This, I think, is a mindset that is worth getting into early on. It would be easy to say “oh, it was a terrible crop, why bother.” Or perhaps to say that the birds can have the last of the sunflower heads – and perhaps they are entitled to a share of the grain as well. Fair enough, but now they’ve had their share, and I’m taking mine. Even if it is imperfect. Even if it wasn’t what I dreamed of.
We live in a world that throws away nearly half of all the food it produces – and a world where we increasingly struggle to feed everyone. There’s a connection there – the food I don’t salvage is lost, and I buy in the markets. Don’t get me wrong, I’m grateful for the markets, but everything I waste, that is lost that doesn’t have to be costs us something.

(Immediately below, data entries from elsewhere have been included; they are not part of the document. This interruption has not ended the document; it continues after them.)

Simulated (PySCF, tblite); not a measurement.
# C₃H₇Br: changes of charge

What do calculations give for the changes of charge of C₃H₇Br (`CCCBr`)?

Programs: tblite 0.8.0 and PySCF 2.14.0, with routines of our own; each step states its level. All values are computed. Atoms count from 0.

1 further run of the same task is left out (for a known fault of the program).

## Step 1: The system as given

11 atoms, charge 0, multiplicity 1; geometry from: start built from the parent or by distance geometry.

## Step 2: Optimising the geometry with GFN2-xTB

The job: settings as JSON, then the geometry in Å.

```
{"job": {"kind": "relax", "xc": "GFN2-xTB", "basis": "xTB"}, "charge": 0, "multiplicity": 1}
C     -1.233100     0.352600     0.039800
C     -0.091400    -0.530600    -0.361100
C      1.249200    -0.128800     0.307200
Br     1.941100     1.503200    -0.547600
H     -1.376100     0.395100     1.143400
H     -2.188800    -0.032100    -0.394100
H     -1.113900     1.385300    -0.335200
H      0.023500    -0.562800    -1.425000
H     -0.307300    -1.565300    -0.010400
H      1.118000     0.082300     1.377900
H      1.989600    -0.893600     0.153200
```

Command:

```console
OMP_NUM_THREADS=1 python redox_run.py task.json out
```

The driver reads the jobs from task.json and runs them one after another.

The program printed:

The ability to make something of vegetables caught by frost, flooded, stunted by drought, partially eaten by some creature is one of our gifts – food preservation methods can mean that something that would otherwise have been lost can be saved – onions that won’t store well can be dehydrated or frozen, as Gussow points out. Or new recipes arise for green tomato pickles, the outer leaves of cabbage and green pumpkin pie. It is food, and you don’t waste it.
Today, in front of the woodstove, my children and I will draw back the husks of what corn survived and hang it up to dry further in the house. Most of the ears are full, some are not, but we will save what we can – because it is our food. When we committed to growing it, we committed to this – that we will regard our food as primary. I’ve no sorrow in buying to replace a lost crop when needed, but if I grow it, and I possibly can, I will eat what I grow before I rely on other sources.
It is hard to believe how differently people who live through food scarcity regard food – in some cultures, to tread on a piece of dropped bread is a sin, and a deep one. In Elizabeth Erlich’s superb memoir _Miriam’s Kitchen_ she observes her Holocaust survivor mother-in-law using her thumb to ensure that every drop of egg white was removed from a shell. When she enquires, her mother in law observes that her own father died of starvation – how could she ever waste food? We blur and grey the fact that there is a connection between the food lost to waste and the hunger of others – it is not as direct as “children are starving in India so finish your twinkie” but what you buy and grow and use shapes markets that transform the lives of others.
We are told that the only good and safe and healthy food is perfect – we are lied to and told that perfect looking is the same as tasty, safe and healthy. Up to 20% of all produce in the US is discarded and wasted simply because of cosmetic imperfections. We thus lose the old habits of thrift and care, and the value that says “this is food, we do not let it go to waste.”
So out we go, to scavenge in the mud for our food. And then back to the kitchen to transform the muddy, imperfect and nearly lost into the delicious and perfect – the roasted tomatillo sauce, the green tomato pickles, the peach jam and leather, the spiced plum chutney, the roasted corn salsa. There is treasure in the mud, good food for the claiming, and we will not let it go.